At around 6:00 a.m. this morning National Geographic Explorer arrived at the towering Cliffs of Moher in County Clare on the west coast of Ireland. These iconic cliffs rise 600 feet and stretch for five miles. The alternating layers of Carboniferous Period shales and sandstones have been sculpted by the incessant pounding of Atlantic waves into a myriad of headlands, caves, arches and stacks. Rock ledges offer safe nesting sites for a wide range of seabirds including guillemots, razorbills, kittiwake, fulmar and cormorant. In grassy banks close to the cliff top, puffins abound. Indeed the Cliffs of Moher are one of the most important, protected seabird colonies in Europe. Large rafts of birds were gathered on the water and, with huge numbers of others wheeling through the air, their combined cacophony of cries was a veritable avian concert.

These dramatic cliffs were once known as the “Great Wall of Thomond,” a reference to the famous O’Brien Dynasty of medieval times who ruled this area of western Ireland. This influential family owe their foundation to none other than the last great High King of Ireland, Brian Boru, who was slain by a fleeing Viking warrior at the end of the Battle of Clontarf, an historical event of huge significance in Ireland which celebrated its 1,000-year anniversary just last month.

Following breakfast we boarded the Zodiacs and landed in the harbour at Kilronan, the main village on Inish Mor, the largest of the three Aran Islands that lie off Galway. This is a celebrated archipelago which was immortalised in literature through the genius of J.M. Synge, a famous Irish playwright. A film made by the American director Robert Flaherty in 1934 showcased the traditional life of the Aran islanders and their daily struggle for survival with the sea. The film, Man of Aran, is a classic.

Small mini buses took us to our morning’s main visit, the prehistoric monument known as Dun Aengus. Located atop a 300-foot cliff on the south coast of the island, archaeological excavations have revealed activity on this site over a 2,500-year period. The main occupation was in the late stages of Ireland’s Bronze Age. A multi-period and multi-functional site, this ranks as one of the most impressive prehistoric monuments in Europe. The island is a karstic area with text book examples of limestone pavement, clints and grikes, fine examples of which we examined as we traversed the landscape. It has a unique combination of plants consisting of representatives from temperate, Mediterranean, alpine and arctic areas – a veritable botanical metropolis.

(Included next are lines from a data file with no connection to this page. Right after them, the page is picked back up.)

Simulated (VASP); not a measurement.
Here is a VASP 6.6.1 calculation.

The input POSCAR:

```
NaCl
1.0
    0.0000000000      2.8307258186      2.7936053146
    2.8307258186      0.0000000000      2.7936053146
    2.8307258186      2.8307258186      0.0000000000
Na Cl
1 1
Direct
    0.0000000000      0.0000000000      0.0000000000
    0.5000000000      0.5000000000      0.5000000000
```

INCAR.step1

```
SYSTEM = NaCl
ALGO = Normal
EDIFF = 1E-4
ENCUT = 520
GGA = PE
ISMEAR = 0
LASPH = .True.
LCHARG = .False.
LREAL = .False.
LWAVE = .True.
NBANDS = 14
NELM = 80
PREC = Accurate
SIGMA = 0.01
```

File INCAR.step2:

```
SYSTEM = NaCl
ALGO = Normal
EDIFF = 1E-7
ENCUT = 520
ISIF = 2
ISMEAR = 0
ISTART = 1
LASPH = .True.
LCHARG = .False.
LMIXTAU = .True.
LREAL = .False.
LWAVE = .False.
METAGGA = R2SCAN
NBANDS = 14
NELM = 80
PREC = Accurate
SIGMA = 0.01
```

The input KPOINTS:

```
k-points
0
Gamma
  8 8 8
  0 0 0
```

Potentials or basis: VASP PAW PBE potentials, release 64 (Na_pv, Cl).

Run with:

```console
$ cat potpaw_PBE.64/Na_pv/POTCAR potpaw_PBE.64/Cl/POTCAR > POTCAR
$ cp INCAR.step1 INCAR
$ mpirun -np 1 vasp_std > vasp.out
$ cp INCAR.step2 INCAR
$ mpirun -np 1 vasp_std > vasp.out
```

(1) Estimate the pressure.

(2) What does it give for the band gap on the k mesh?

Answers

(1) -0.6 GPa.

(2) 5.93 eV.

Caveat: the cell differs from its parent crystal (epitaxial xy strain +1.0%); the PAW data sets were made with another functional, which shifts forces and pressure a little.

We returned to the ship for lunch and then spent the afternoon exploring the smaller sister island of Inisheer– and what a treat this was!! We were met on the quayside by a local transport provider who arranged for us to be taken in a variety of tractor-drawn vehicles and a mini-bus to a couple of historical heritage sites on the island. These included a 15th century castle and a 6th century early Christian monastic site.

The latter was particularly engaging. Located adjacent to one of the beaches, wind- blown sand has accumulated around the original ancient church complex to form a high mound which has been used as a place of burial for over 1,500 years. The gravestone of the founding saint has been housed in a small protective building on the site. Fresh air, a visual feast of spectacular coastal vistas and an insight into island life on the western fringe of Continental Europe honed our appetites, which were satiated with mouth-watering Dingle Bay oysters and glasses of Irish Guinness served in the lounge during cocktail hour and recap.